This week marks the 85th anniversary of Marian Anderson’s 1939 Lincoln Memorial performance, a pivotal moment in civil rights history. It also marks The Philadelphia Orchestra’s announcement of the Great Stages Gala Concert honoring Marian Anderson on June 8th. The event will be hosted by GRAMMY and Emmy award-winning musician, actor, and producer Queen Latifah.
The memorable night will be one of many firsts. The concert will follow a rededication ceremony that transforms the Verizon Hall at the Kimmel Center for the Performing Arts into the Marian Anderson Hall, home of The Philadelphia Orchestra. The newly named hall will be the first major concert venue in the world to honor Anderson and the Great Stages Gala Concert will be the debut event to take place in the hall.
All of the performances will have a connection to Marian Anderson, including a special orchestration of Florence Price’s arrangement of “My Soul’s Been Anchored in the Lord,” which was sung by Marian Anderson at her Lincoln Memorial performance on April 9, 1939. The evening will also feature performances by music and artistic director Yannick Nézet-Séguin and The Philadelphia Orchestra with soprano Angel Blue, actress and singer Audra McDonald, and jazz pianist Marcus Roberts.
“I know it will be a moving and meaningful experience to perform for the first time on the stage of Marian Anderson Hall with The Philadelphia Orchestra,” expressed Nézet-Séguin in a press release. “To have exceptional artists like Queen Latifah, Angel Blue, Audra McDonald, and Marcus Roberts—themselves trailblazers in their fields—join us for this momentous occasion will make the evening even more special, as we continue to create a more representative art form. We hope that every person feels welcome in our music and in the concert hall, and that every performance in Marian Anderson Hall serves as a reminder of her legacy and as an inspiration.”
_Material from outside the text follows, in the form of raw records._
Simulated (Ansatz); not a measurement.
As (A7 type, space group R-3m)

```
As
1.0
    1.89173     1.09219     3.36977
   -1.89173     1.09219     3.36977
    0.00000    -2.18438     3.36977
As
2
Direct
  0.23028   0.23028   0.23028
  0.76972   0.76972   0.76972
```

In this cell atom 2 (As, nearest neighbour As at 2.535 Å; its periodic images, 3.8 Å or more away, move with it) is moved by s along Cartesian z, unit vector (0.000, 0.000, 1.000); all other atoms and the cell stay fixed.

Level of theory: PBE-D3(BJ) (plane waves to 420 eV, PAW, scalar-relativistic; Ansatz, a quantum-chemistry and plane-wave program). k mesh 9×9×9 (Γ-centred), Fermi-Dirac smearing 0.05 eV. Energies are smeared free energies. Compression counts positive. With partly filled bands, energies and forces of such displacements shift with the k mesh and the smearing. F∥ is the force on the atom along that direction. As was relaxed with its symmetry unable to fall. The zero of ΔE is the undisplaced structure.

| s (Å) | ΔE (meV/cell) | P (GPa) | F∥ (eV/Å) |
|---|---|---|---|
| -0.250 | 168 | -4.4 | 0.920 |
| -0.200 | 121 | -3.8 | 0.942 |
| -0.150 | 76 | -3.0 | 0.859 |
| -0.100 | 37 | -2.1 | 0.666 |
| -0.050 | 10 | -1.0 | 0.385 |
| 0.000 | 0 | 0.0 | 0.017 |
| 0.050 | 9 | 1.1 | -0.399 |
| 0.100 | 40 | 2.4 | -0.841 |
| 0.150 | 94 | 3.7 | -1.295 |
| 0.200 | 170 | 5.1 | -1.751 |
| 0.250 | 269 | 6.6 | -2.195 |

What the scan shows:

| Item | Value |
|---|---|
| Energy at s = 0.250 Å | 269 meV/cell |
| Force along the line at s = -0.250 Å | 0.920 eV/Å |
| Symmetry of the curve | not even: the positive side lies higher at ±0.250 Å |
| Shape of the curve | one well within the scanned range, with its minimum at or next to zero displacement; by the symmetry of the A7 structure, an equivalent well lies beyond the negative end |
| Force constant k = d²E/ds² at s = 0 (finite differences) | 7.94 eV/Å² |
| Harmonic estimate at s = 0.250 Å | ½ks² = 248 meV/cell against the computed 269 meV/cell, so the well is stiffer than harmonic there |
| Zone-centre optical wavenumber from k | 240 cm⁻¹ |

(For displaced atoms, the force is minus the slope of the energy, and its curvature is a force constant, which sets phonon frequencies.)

Born in Philadelphia, Marian Anderson was an acclaimed contralto and civil rights activist. She sang with The Philadelphia Orchestra 12 times between 1937 and 1957. After retiring from singing, she returned to the Orchestra to narrate Aaron Copland’s A Lincoln Portrait several times at the Saratoga Performing Arts Center in Saratoga Springs, New York, and at the Robin Hood Dell in Philadelphia. She became a figure for the civil rights movement and Black artists’ struggles when she performed before 75,000 people on the steps of the Lincoln Memorial on this day in 1939 after being denied the opportunity to sing at the Constitution Hall in Washington, DC, due to her race. The Marian Anderson Hall will be a permanent monument to Anderson’s artistry and legacy.